FIG. 2 illustrates part of the operating program stored in the read only memory of the controller 3 for monitoring and controlling power boost operation of the engine 1. Upon applying power to the controller 3, step 10 initializes the controller and, in particular, sets a variable COUNT to 45,000. Step 11 determines whether the control 5 is requesting power boost and if not, this step 11 is repeated after a delay 12. Alternatively, power boost operation may be controlled within an interrupt program. If power boost is required, step 13 sets a variable x to the percentage of power boost which has been demanded by the control 5. Step 14 then causes the fuel injection system 2 to increase the fuelling so as to provide x% power boost by the engine 1. Step 15 causes the controller to wait for 10 milliseconds and step 16 checks whether the variable COUNT has reached zero. If not, step 17 tests whether x% of power boost is still being requested. If so, step 18 decrements the variable COUNT by x and returns control to the step 15. If not, step 19 tests whether power boost is still being requested by the control 5. If so, control is returned to the step 13. If not, control passes to step 20.
The steps 13 to 19 are performed until the request for power boost is removed or the variable COUNT reaches zero. When COUNT reaches zero, the increased fuelling is removed at step 21 and the variable COUNT is incremented by 5 at step 22. Step 23 tests whether the variable COUNT has reached 45,000 and, if not, the controller waits 10 milliseconds in accordance with step 24 before returning control to the step 22. When the variable COUNT reaches 45,000, control is returned to the step 11 so as to wait for the next request for power boost. Thus, the steps 21 to 24 prevent power boost operation for 90 seconds after power boost has been requested for the maximum permissible continuous time.
If the request for power boost is removed before the variable COUNT reaches zero, the step 20 removes the increased fuelling by the fuel injection system 2. The controller then waits 10 milliseconds at step 25 and tests at step 26 whether power boost has been requested again. If so, control passes to the step 13. If not, step 27 increments the variable COUNT by 5 and step 28 tests whether the variable COUNT has reached 45,000. If not, control passes to the step 25. When COUNT reaches 45,000, control returns to the step 11 to await further requests for power boost.

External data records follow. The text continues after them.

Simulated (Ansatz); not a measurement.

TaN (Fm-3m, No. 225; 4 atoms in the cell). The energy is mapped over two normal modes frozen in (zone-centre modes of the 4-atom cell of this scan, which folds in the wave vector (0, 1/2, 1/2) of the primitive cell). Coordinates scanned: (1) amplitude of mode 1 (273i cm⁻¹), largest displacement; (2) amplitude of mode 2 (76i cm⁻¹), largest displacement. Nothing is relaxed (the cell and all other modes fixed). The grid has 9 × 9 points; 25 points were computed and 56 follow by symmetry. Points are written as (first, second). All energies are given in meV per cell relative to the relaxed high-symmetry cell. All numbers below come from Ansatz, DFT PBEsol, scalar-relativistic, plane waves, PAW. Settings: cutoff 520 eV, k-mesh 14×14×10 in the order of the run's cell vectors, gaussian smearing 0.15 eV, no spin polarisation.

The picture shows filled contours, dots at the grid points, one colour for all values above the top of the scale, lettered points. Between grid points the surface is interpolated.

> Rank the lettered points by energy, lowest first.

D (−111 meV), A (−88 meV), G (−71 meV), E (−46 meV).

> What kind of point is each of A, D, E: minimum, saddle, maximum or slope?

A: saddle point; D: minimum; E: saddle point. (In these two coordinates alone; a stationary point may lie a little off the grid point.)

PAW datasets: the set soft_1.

The steps 25 to 28 return the variable COUNT to its maximum value at the same rate as the steps 22 to 24 but, because the maximum permissible power boost operation time was not reached during power boost operation, further requests for power boost operation are implemented immediately but with the current value of the variable COUNT. The permitted maximum time for power boost operation is thus dependent on the recent history of power boost operation of the engine.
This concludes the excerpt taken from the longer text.